I do not understand the explanation of "because struct s is treated as if it did not contain member d".

The C standard also says “In most situations, the flexible array member is ignored.” It is unclear why you would not understand what the meaning of this is. If struct s is declared struct s { int n; double d[]; };, then, in most situations, the C implementation behaves as if it were declared struct s { int n; };. Therefore, struct s t2 = { 1, { 4.2 }}; fails because the 4.2 is an initializer for something that, in effect, does not exist.

It is sensible to ask why this is the situation. For the most part, I expect a compiler could support a definition in which the array initializers were counted and used to set the structure size. Certainly compilers do this with array definitions such s int a[] = { 3, 4, 5};. However, that is not the typical use case for flexible array members. Typically, a program receives information about how many elements it will need to manage with the structure, allocates space for the structure with space for those elements included, and then puts a structure in the allocated space. That is, the typical use case for structures with flexible array members is with dynamically allocated space. I expect the C committee saw little need to require compilers to support flexible array members in static or automatic objects, instead of dynamic objects.

Answer 2

I guess this is a language defect. While it might make no sense to initialize a flexible array member, the standard needs to address that issue somewhere. I can't find such normative text anywhere.

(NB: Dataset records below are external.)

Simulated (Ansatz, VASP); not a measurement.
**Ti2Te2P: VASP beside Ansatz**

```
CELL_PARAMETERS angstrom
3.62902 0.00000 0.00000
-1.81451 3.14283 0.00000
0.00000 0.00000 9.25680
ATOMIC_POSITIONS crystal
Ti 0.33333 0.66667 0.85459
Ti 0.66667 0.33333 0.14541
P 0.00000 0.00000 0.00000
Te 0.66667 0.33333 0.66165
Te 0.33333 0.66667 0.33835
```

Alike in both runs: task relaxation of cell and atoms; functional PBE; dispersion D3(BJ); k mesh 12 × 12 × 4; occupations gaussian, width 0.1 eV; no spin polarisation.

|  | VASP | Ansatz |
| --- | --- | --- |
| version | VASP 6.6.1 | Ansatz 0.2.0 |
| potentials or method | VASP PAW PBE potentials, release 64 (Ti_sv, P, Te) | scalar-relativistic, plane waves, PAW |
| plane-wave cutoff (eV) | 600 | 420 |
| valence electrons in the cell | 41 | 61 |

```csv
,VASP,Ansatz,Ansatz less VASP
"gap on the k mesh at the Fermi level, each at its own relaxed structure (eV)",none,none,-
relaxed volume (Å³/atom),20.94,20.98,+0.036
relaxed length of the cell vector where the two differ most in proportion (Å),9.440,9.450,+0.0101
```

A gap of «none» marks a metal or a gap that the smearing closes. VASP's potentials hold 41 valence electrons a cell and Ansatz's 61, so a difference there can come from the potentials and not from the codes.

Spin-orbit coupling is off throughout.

The definition of a flexible array member is, C17 6.7.2.1/18:

As a special case, the last element of a structure with more than one named member may have an incomplete array type; this is called a flexible array member. In most situations, the flexible array member is ignored. In particular, the size of the structure is as if the flexible array member were omitted except that it may have more trailing padding than the omission would imply.

From this we learn that a flexible array member is an incomplete array type. We do not however learn in what situations the flexible array member is ignored, save for when calculating the size of the struct. "In most situations" isn't helpful and is the defect - this needed to be expanded to an exhaustive list, including the behavior of flexible array members when part of an initializer list. Otherwise one may assume that it behaves just like any other array of incomplete type.

C17 6.2.5/22:

An array type of unknown size is an incomplete type.

And then the rules for initialization say, C17 6.7.9:

The type of the entity to be initialized shall be an array of unknown size or a complete object type that is not a variable length array type.

So far there is no normative text saying that we are not allowed to provide an initializer for a flexible array member - on the contrary. The example in the question (C17 6.7.2.1 example 21) is not normative, since examples aren't normative in ISO standards. The example doesn't mention which constraint that is violated, nor does it mention where it says that the flexible array member must be ignored.

I suppose I'd probably file a DR about this.

Answer 3

You've omitted some important language in the example you quoted - here's the full text:

20 EXAMPLE 2 After the declaration:

struct s { int n; double d[]; };

the structure struct s has a flexible array member d. A typical way to use this is:

int m = /* some value */;
struct s *p = malloc(sizeof (struct s) + sizeof (double [m]));

and assuming that the call to malloc succeeds, the object pointed to by p behaves, for most purposes, as if p had been declared as:

struct { int n; double d[m]; } *p;

(there are circumstances in which this equivalence is broken; in particular, the offsets of member d might not be the same).

IOW, flexible array members only really come into play if you allocate the struct instance dynamically and allocate additional space for the array member.

A flexible array member has no size, so it doesn't contribute to the size of the struct type - that is, the result of sizeof (struct s) evaluates to the size of the type without the array.

Answer 4

IMO it is because sizeof of the initialized this way struct cannot be determined in another compilation unit when the struct is declared as extern.